Arrays & Strings

There are two vital data types we haven't formally looked at yet. These are the string and array data types. These are integral to building collections of data and being able to store large chunks of data in a single variable.

Strings

What are strings? Strings are a sequence bytes represented as a collection of characters (chars) that (typically) end in a null-string-terminator. Strings are the primary type used to interact with any form of IO with all forms of data being serialized to and from strings. C doesn't have a dedicated type for strings. This is because strings are just a collection of char and this can simply be represented as a contiguous block of memory interpreted as char. To create a block of char, use the [] initialiser after the variable name. This will create a block that is the same size as its initialiser string. String literals are introduced using double quotes. eg.:

char str[] = "Hello";

Note:

  • Unlike some languages; like Python, there is a big difference between single quotes ('') and double quotes (""). Single quotes are exclusive to character types while strings are always double quotes, even if they only store a single character.
  • If you have intellisense and hover over a string literal you might notice it states its size as one more then the number of characters actually in the string. This is because all string literals have an invisible character '\0' called the null-terminator which is used to denote the end.

Arrays

Strings are not the only collection type; in fact, they are a specialisation of a more generic structure in C called arrays. Arrays represent a contiguous sequence of elements, all of which must be of the same type. Arrays also must have a known size at compile time meaning they cannot be dynamically resized. Elements of an array are accessed using the subscript operator [] which takes a 0-based index. Arrays in C are very primitive and are designed to be a close analogy to a machine memory. Array types are any variable name suffixed with []. The size of the array can be explicitly set by passed an unsigned integral constant to the square brackets however, if the initial size is known then the size can be elided. Arrays are initialised using an initialiser list which are a comma separated list of values surrounded in braces ({}) with strings being the only exception.

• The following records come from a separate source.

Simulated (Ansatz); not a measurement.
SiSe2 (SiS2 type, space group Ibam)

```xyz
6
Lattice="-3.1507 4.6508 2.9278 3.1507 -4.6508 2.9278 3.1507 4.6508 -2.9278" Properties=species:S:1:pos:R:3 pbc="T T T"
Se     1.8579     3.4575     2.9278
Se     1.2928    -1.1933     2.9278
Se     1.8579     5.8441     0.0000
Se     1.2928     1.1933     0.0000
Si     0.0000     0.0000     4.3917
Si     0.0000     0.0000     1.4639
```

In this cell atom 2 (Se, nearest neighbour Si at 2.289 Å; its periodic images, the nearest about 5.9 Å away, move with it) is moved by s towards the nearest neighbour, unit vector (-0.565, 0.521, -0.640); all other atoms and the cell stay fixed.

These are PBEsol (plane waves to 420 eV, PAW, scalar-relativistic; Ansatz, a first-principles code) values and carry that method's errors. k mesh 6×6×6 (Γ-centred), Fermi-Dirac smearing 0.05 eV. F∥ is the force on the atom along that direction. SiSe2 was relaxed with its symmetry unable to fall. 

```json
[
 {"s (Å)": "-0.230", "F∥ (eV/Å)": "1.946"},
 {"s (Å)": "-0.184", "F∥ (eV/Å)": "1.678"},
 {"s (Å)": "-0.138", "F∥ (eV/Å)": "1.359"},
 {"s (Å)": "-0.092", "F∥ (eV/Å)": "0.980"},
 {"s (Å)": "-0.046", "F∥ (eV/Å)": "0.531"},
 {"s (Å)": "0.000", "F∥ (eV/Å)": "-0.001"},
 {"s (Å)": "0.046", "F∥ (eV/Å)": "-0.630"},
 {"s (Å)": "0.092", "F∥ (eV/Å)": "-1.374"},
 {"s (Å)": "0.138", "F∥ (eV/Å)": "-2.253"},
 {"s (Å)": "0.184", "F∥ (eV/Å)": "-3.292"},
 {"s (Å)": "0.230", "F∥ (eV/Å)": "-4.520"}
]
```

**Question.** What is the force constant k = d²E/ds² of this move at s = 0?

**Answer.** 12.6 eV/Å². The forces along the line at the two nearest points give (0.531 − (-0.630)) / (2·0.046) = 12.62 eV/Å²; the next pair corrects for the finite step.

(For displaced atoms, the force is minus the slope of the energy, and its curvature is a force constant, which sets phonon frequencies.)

Note: Because there are no complex types in C, strings are just an array of char.

#include <stdio.h>

int main()
{
    int a[] = { 1, 2, 3, 4 };
    char b[5] = { 'H', 'e', 'l', 'l', 'o' };

    printf("{ %d, ", a[0]);
    printf("%d, ", a[1]);
    printf("%d, ", a[2]);
    printf("%d }\n", a[3]);

    printf("\"%c", b[0]);
    printf("%c", b[1]);
    printf("%c", b[2]);
    printf("%c", b[3]);
    printf("%c\"\n", b[4]);

    return 0;
}